Framework for Seismic Vulnerability Assessment of RC High-rise Wall Buildings

With population growth and urbanization, the number of high-rise buildings is rapidly growing worldwide resulting in increased exposure to multiple-scenario earthquakes and associated risks. The wide range in the frequency content of expected ground motions impacts the seismic response and vulnerability of this class of structures. While the seismic vulnerability of some high-rise building classes has been evaluated, the vulnerability of these structures under multiple earthquake scenarios is not fully understood, highlighting the pressing need for the development of a framework to address this complex issue.
This study aims to establish a refined framework to assess the seismic vulnerability of RC high-rise wall buildings in multiple-scenario earthquake-prone regions. A deeper understanding of the responsive nature of these structures under different seismic scenarios is developed as a tool to build the framework. The framework is concluded with analytically-driven sets of Seismic Scenario-Structure-Based (SSSB) fragility relations.
Different nonlinear modelling approaches, software, and key parameters contributing to the nonlinear analytical models of RC high-rise wall structures are investigated and verified against full-scale shake table tests through a multi-level nonlinear modelling verification scheme. The study reveals the superior performance of 4-noded fibre-based wall/shell element modelling approach in accounting for the 3D effects and deformation compatibility. A fundamental mode damping value in the range of 0.5% is found sufficient to capture the inelastic response when initial stiffness-based damping matrix is employed.
A 30-storey reference wall building located in the multiple-scenario earthquake-prone city of Dubai (UAE) is fully designed and numerically modelled as a case study to illustrate the proposed framework. A total of 40 real earthquake records, representing severe distant and moderate near-field seismic scenarios, are used in the Multi-Record Incremental Dynamic Analyses (MRIDAs) along with a new scalar intensity measure.
A methodology is proposed to obtain reliable SSSB definitions of limit state criteria for RC high-rise wall buildings. The local response of the reference building is mapped using Net Inter-Storey Drift (NISD) as a global damage measure. The study reveals that for this class of structures, higher modes shift the shear wall response from flexure-controlled under severe distant earthquakes to shear-controlled under moderate near-field events. A numerical parametric study employing seven RC high-rise wall buildings with varying height is conducted to investigate the effect of total height on the local damage-drift relation. The study reveals that, for buildings with varying heights and similar structural system, NISD is better linked to the building response and well correlated to structural member damage, which indicates that only one set of SSSB limit state criteria is necessary for a range of buildings.

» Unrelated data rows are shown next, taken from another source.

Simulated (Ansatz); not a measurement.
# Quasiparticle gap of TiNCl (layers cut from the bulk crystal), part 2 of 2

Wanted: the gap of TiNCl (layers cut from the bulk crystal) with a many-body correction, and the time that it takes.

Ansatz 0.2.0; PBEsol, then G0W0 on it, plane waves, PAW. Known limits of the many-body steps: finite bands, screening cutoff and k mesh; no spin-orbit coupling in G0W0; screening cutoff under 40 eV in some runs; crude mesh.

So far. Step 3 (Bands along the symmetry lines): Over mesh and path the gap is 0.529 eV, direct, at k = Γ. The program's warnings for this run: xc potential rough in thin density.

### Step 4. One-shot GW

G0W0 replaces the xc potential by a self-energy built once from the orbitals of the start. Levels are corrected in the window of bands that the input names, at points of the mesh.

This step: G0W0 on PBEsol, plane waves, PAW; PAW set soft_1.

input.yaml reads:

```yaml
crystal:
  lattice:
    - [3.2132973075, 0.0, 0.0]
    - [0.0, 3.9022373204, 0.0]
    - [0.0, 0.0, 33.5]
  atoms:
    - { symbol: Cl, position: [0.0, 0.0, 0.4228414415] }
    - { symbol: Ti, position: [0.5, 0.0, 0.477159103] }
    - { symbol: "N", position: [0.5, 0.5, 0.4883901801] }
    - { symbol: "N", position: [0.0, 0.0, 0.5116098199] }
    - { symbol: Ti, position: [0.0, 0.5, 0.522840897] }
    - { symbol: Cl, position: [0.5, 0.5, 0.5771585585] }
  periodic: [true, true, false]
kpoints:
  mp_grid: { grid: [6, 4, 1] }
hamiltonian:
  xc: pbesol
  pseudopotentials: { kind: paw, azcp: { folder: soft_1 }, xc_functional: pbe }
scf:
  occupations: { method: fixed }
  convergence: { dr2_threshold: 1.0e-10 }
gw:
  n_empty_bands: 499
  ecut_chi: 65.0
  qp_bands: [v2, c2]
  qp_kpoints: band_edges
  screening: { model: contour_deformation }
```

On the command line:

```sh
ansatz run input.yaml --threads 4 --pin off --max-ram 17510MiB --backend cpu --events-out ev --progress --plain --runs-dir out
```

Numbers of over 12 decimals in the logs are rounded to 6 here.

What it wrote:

The study concludes with finalising the layout of the proposed refined framework to assess the seismic vulnerability of RC high-rise wall buildings under multiple earthquake scenarios. A methodology to develop refined fragility relations is presented where the derived fragility curves are analysed, compared, and correlated to varying states of damage.
Finally, a methodology to develop Cheaper (simplified) Fragility Curves (CFC) using the defined limit state criteria with a lower number of records is proposed along with a new record selection criterion and fragility curve acceptance procedure. It is concluded that fairly reliable CFCs can be achieved with 5 to 6 earthquake records only.